Wednesday, October 12, 2005

Mystery Street


Mystery Street (1950) is a film noir about “the other side” of the other side. A b-girl picks up a guy at a bar and they drive off to Cape Cod for the night, only she drops him half-way there and drives off for another rendezvous: expecting to meet her lover, she meets her death. After this seedy introduction, the film steers into the story of a young detective, played by Richard Montalban, giddy over his first murder case. Much like He Walked by Night (1948), Mystery Street demystifies police investigations, though it feels more the product of naïve idealism than gritty reality.

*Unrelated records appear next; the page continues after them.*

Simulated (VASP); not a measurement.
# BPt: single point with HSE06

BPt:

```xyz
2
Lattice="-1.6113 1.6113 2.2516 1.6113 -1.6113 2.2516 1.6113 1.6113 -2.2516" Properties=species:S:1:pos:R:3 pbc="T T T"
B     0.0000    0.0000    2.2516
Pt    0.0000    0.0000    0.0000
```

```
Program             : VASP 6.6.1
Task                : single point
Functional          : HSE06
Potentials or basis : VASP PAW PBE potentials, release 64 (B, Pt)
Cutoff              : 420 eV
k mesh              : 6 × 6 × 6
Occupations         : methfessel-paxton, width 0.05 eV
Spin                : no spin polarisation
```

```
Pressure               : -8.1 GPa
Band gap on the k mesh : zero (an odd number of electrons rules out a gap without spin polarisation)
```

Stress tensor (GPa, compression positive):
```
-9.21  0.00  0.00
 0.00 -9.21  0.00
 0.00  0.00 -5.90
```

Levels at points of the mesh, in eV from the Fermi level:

At one point, a Harvard professor walks through how he reassembled the bones of a skeleton, and then determined that the victim was a girl, aged 24, 65 inches tall, and danced on her toes frequently. He is the real hero of the film, the professor who reconstructs the crime, not the police officer in doubt of his capabilities, nor the martyred innocent who was falsely accused. The killer also defies the typical anti-hero nature of so many film noir: he is peripheral, and largely ignored. There are no psychological or any –ical sides to him at all, save for the logical basics: he killed his pregnant girlfriend so his wife wouldn’t find out.

Killing the girlfriend is timeless. It's just not deep enough, or dark enough, to carry the movie all alone.